Wednesday, June 3
The sky was darkening and windy when I left this morning. In the morning I began to do the video editing for the summer course, and then alternated between making backdrops and dealing with administration. There are four external students on the course, who have each paid 50€. The stakes continue to rise.
I paused for a Skype meeting with Jutta. The changes Fred has imposed to deal with Tommy’s departure are going to cause us a lot of pain, and Jutta and I needed to work out our response before the emergency team meeting tomorrow. We also discussed the fact that I have to clear 300 hours in my timetable to make way for some new responsibilities. Next year I will be paid for my participation in Nobanet, and for managing the Lynda accounts. These means that Andrej will have to teach more, or we will have to rethink some courses.
I suggested that we run the summer course as a MOOC in Period 3 and have the second year students take that as the new course on interactive storytelling. Jutta was not as enthusiastic about this as me but, one way or another, it will happen.
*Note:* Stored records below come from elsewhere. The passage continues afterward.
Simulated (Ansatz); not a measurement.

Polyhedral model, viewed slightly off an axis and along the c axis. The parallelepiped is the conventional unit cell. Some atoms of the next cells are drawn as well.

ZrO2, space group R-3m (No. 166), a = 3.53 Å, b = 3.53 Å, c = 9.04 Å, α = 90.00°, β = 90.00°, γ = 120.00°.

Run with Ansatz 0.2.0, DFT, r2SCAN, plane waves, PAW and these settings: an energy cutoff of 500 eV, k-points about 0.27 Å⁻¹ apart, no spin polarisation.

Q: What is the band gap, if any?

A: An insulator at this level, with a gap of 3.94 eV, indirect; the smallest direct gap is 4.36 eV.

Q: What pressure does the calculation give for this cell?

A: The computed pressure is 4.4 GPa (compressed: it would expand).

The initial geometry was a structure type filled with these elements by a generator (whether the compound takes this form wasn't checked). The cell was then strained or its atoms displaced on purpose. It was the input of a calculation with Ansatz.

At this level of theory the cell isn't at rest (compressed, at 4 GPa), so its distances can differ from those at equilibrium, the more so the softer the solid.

At 16:00, after a hard day staring at the screen, lining up the backdrops and editing the video and sound, I made a crucial mistake. I attempted to rectify this and, in doing so, compounded the error in such a way that there was no possible way to undo it. I had a string of video bits with unsynced and possibly missing sound, and I wanted to cry.
As Robert pointed out to me, “that’s the way it is with digital editing”. He was right. The original file still exists and I can do it again tomorrow. Am I on a tight deadline? Yes. Have I completely wasted a day? Almost, but not quite. It should be faster to do it a second time, ho ho.
By the time I left for home the weather had completely changed and I stepped out into a bright summer day.
This was a day of disaster. Irma and I went to Prisma to get some shopping and while we were there a conversation went bad and then spiralled out of control, to nobody’s delight. This happens occasionally. There is a term for it: grief.
Now I am out for a long walk, and watching the sun start to go down. I am trying to catch the sunlight and barely managing.
By the time I go to bed the cat will still be out playing in the sun somewhere.